FX Options
For details on expiry and settlement of FX options at Saxo, please refer to An introduction to FX options or consult the FX Options trading conditions for further information.
Listed options
Equity options are usually settled physically, whereas index options are normally settled in cash. Always check in the order ticket which settlement type applies to the option in question.
Cash settlement
With cash settlement, there is no delivery of the underlying asset; instead, the result is settled in cash. This is the case, for example, with index options, because an index itself cannot be bought or sold.
Physical settlement
With physical settlement, the underlying asset (usually a share or ETF) is actually delivered or taken up.
Example
If you have a long position in a Royal Dutch Shell (Shell) call option that is in the money at expiration, Saxo will generally exercise this option automatically for you. You will then receive the underlying shares in your portfolio.
Automatic exercise at expiration
Please note:
- In-the-money (ITM) options are, in principle, automatically exercised (for bought options) or assigned (for written options) on the expiration date.

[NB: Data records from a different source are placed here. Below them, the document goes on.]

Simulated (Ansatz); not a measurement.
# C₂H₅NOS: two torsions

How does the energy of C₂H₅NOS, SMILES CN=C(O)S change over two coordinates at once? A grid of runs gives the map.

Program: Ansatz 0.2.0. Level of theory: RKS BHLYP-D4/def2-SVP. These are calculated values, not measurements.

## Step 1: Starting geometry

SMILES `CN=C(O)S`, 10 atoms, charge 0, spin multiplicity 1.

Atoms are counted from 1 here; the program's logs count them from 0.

- This applies to both call and put options, and to both long and short positions.
If you do not close a bought ITM call option before expiration, we will automatically exercise this option for you. In the case of physical settlement, you will then receive the underlying shares in your portfolio. In the case of cash settlement, the result will be settled in cash.
Post‑expiration adjustments: contrary instructions
After expiration, it may occur that the outcome of one or more option positions is adjusted retroactively. This is related to so‑called contrary instructions in the options market.
What normally happens at expiration?
What happens at expiration day depends on whether your options are ITM or OTM.
| As a standard rule in the options market, on the expiration day: | |
| All ITM options are automatically exercised/assigned | All OTM options automatically expire worthless |
| Based on this, on the expiration date we initially process your options as follows: | |
| ITM options: automatically exercised/assigned | OTM options: automatically expired worthless |
We do this so that:
- your margin and risk position can be calculated in a timely and accurate way;
- your portfolio can show as quickly as possible a realistic picture of your (potential) positions after expiration;
- we can immediately take measures, where necessary, to limit margin deficits or uncovered short positions.
What are contrary instructions?
Most listed options follow the exercise-by-exception rule, where ITM options are automatically exercised and OTM options automatically expire worthless.
When trading options, “contrary instructions" are instructions you give to override the default automatic exercise process at expiry. This means that:
| Option holders always have the right to: | |
| Choose not to exercise an ITM option; or | Exercise an OTM option anyway. |
When an option buyer submits such a conflicting instruction, it is called a contrary instruction. After receipt and processing by the market (for example via the central counterparty/clearing), the previously processed outcome of an option can be corrected.
| This can work in two ways: | |
| An option previously exercised/assigned as ITM can still be booked as worthless (OTM); | An option previously processed as worthless (OTM) can still be booked as exercised/assigned (ITM). |
What does this mean for you?
Due to such a correction, the following may occur:
- You may (continue to) be assigned on your written option position(s), as they are now visible in your portfolio;
- An option that previously appeared on your account as exercised/assigned can still be processed as worthless (or vice versa);
- Any underlying positions (shares/ETFs) that were previously created or closed automatically due to exercise/assignment may be reversed or adjusted.
As a result, your portfolio may still change after the initial expiration processing, for both ITM and OTM options.
What can you do in case of a post‑expiration correction?
If a correction has taken place on the expiration, we ask you to:
-
Check your account for:
- the (adjusted) expiration status of your options: ITM/OTM and whether or not exercised or assigned;
- the current status of your underlying positions (shares/ETFs, index exposure).
-
Adjust or cancel any related orders, for example:
- buy or sell orders in the underlying share;
- hedges or other strategy orders that are no longer appropriate due to the change.
-
Pay attention to any net short positions
If a (new or adjusted) net short position has arisen as a result of the change, we may have entered or modified a buy‑back order to cover this position. Check whether this still matches your investment objectives.